Emmanuel Macron plans to use his first full day as president of France to fly to Berlin to lobby for greater Eurozone integration. Macron wants a common budget and a joint finance minister for all 19 states to have adopted the euro.
In a gesture which will be interpreted by many as a demonstration that Macron’s priorities lie with the European Union rather than France, the new president will meet with German Chancellor Angela Merkel in the hopes of persuading her that greater European integration is in both of their countries’ interests.
“The truth is that we must collectively recognise that the euro is incomplete and cannot last without major reforms,” Macron said in a speech delivered in Berlin in January.
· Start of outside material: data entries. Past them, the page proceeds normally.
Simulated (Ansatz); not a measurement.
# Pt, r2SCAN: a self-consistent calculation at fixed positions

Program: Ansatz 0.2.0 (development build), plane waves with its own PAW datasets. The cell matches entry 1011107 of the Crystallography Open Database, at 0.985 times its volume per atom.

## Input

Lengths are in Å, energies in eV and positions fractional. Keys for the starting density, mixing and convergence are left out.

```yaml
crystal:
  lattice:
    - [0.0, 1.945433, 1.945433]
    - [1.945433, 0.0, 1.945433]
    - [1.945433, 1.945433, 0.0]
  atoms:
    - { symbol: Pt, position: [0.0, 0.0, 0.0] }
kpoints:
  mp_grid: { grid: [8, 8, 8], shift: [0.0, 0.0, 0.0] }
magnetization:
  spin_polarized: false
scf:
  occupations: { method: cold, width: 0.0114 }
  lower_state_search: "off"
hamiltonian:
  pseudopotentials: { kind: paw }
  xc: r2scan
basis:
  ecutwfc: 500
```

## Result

He continued: “It has not provided Europe with full international sovereignty against the dollar on its rules. It has not provided Europe with a natural convergence between the different member states.”
Arguing that a dysfunctional euro and ongoing trade surpluses were to Germany’s benefit, Macron said that lack of trust between France and Germany was acting as a roadblock to reforms which would increase solidarity between the 19 eurozone states.
“The euro is a weak deutsche mark,” Macron insisted. “The status quo is synonymous, in 10 years’ time, with the dismantling of the euro.”
Macron plans to tackle the problems with the euro, as he sees them, with major reforms at the European level. Amongst his planned reforms is the creation of a common eurozone budget managed by a joint finance minister, and the creation of a ‘two tier’ EU, with the Eurozone countries moving ahead of the other member states.
If enacted, the reforms would constitute the biggest step so far toward integration of European states into one entity.
Many of the new president’s proposals are still nothing more than vague outlines. But Sylvie Goulard, one of Macron’s foreign policy advisers, says Macron is deadly serious in his ambitions.
A series of domestic economic reforms, including a €60 billion cut in public spending over five years, a pledge to keep the country’s deficit to under three per cent of GDP, and a cut in corporation tax from the current rate of 33.33 per cent to 25 per cent seem to have been designed with Berlin, rather than the French people, in mind.
Macron’s hope is that building economic credibility at home will help to persuade Germany to back him on the European stage.
“France must carry out structural reforms: it’s good for us and will reassure our partners, and chiefly Germany,” he said in February. “If we don’t have a brave plan of structural reforms, the Germans won’t follow us.”
But he may have a more difficult time persuading the people of France to back him. Only two candidates in the first round of presidential voting – Macron and Republican candidate François Fillon – made a case for structural reforms during the election campaign.
“The good news is that Macron and Fillon won 50% of the vote, but the bad news is that 50% of the French people still have no idea about what needs to be done, and that poses questions about what happens next,” French economist Charles Wyplosz said.
“France has been in the slow lane for decades, losing political influence in Europe, largely because there have been these arrangements where everyone has these privileges that they have been skilled at protecting. Macron has to confront powerful forces that often by putting 2 million people on the streets have won every battle in the last decade.”
Macron will be officially sworn in as president on Sunday morning after walking up the red carpet to the Élysée Palace. Amongst his first acts as president will be naming his prime minister, being briefed on the nuclear deterrent by the outgoing Socialist leader François Hollande, and making his first speech.
On Monday, he flies to Berlin to meet with Mrs. Merkel, who has welcomed his victory over Front National leader Marine Le Pen in last week’s election.
Macron carries “the hopes of millions of French people and also many in Germany and across Europe,” Merkel said.